Big Emotions: 4 ways to help your teen ‘Sit in the Feelings’
A few years ago when I was still teaching I taught the novel ‘The Time Machine’ by H G Wells to my Year 13 English Literature class. It wasn’t a favourite of mine, but it provided a perfect core text for their comparison coursework on dystopias and some really juicy themes to explore. The story is about a time traveler who shares his experience of travelling into the future, to AD 802,701. Society as we know it has dramatically changed beyond all recognition, and human beings have evolved in a frightening way. The novel is about the evolution of social class, the elite becoming the ‘Eloi’ and the lower class the ‘Morlocks’. It is the Eloi that I want to focus on in this post, the echelon who are weak, fragile, lazy and childlike. Dystopian texts always give us a deliberately exaggerated, horrifying glimpse into a possible future (The Handmaid’s Tale, anyone?!) In this way I believe we can also interpret Wells’ portrayal of the evolution of human beings as a warning about what could happen to future generations if we focus on perfection and the strive to always be happy.

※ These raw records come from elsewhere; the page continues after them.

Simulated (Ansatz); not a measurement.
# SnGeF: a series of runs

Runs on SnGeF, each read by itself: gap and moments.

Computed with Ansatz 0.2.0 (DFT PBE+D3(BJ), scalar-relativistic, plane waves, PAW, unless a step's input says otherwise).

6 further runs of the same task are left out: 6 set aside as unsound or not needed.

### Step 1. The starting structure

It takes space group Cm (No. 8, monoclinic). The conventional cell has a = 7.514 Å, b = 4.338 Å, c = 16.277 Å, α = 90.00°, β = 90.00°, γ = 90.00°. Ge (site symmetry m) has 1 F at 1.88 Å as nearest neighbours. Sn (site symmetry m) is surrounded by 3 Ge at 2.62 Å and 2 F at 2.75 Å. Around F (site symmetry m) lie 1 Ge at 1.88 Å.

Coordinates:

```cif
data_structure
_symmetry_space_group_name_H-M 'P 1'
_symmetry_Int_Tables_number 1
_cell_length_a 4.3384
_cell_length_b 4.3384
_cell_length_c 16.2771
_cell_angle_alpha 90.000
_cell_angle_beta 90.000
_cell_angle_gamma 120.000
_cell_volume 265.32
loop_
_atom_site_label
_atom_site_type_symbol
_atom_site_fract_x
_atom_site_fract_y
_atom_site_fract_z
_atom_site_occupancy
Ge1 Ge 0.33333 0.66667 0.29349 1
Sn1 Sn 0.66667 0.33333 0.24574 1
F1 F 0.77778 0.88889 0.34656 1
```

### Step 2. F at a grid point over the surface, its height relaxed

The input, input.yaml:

Now you might be thinking, ‘Well, what’s wrong with that? Isn’t that what everyone wants-just to be happy?’ And I agree-it is what we want for ourselves and even more so for our children. The problem is that when we try and protect ourselves and our kids from any unhappiness we are in danger of compromising their resilience.
Living a full life means experiencing the light and the shade, and feeling the full range of emotions, however painful and uncomfortable that might be. This is not easy when it comes to our children, particularly when they have so much more to navigate these days, and so much pressure to present a perfect life on social media. But if we don’t allow them to sit in the negative emotions and feelings, we are teaching them to suppress them. And that’s the sort of thing that will come back and bite them on the bum later on in life.